Handling node drains through managed PodDisruptionBudgets

Goals

Handle and block node drains that would cause data unavailability and loss.
Unblock drains dynamically so that a rolling upgrade is made possible.
Allow for rolling upgrade of nodes in automated kubernetes environments like cluster-api

Design

OSDs

OSDs do not fit a single PodDisruptionBudget pattern. Ceph's ability to tolerate pod disruptions in one failure domain is dependent on the overall health of the cluster. Even if an upgrade agent were only to drain one node at a time, Ceph would have to wait until there were no undersized PGs before moving on the next node.

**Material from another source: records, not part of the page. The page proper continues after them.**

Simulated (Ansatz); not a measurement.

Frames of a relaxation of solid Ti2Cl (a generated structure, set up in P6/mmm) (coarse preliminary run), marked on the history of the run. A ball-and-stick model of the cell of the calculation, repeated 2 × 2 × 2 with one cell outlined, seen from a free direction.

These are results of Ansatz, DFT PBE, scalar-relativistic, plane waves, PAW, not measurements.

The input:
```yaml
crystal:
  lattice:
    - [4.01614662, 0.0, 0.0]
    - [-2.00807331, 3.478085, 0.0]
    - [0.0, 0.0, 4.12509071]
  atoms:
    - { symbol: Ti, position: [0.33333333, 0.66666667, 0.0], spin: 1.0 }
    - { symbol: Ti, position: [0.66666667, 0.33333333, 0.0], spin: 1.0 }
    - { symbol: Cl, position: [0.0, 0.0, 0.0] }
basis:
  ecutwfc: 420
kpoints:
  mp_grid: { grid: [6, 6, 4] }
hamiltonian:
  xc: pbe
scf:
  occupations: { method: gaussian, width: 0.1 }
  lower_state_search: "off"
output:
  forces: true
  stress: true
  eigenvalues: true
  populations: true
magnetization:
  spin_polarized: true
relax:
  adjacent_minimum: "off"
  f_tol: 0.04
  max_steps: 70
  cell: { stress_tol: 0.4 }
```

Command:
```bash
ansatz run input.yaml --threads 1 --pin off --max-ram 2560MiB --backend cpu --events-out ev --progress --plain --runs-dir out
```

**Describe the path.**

The failure domain for the PDB is determined by the lowest failure domain enforced by any Ceph RADOS pool. For example, consider a cluster with two pools, bigrbdpool that is associated with a CRUSH rule that enforces rack failure domain, and .mgr that is associated with a CRUSH rule that enforces host failure domain. In this case, the PDB failure domain will be host.

Types of OSD PDBs:

Default PDB:
- Named rook-ceph-osd
- Allows one healthy OSD to go down by setting maxUnavailable=1 on any failure domain.
- Sometimes one or more OSDs might down (non-overlapping drive failures, for example) without any node drained, but PGs are still active+clean. In that case, the downed OSDs are excluded from the PDB through label match expressions.
Blocking PDBs
- Named rook-ceph-osd-<failureDomainType>-<FailureDomainName>. For example: rook-ceph-osd-zone-zone-a
- These PDBs are created on an entire failure domain.
- maxUnavailable is set to 0 to prevent any OSD pod from draining.

We begin with creating the default PodDisruptionBudget for all the OSDs. Once the user drains a node and an OSD goes down, we determine the failure domain for the draining OSD (using the OSD deployment labels). Then we create blocking PodDisruptionBudgets (maxUnavailable=0) for all other failure domains and delete the main PodDisruptionBudget. This blocks OSDs from going down in multiple failure domains simultaneously.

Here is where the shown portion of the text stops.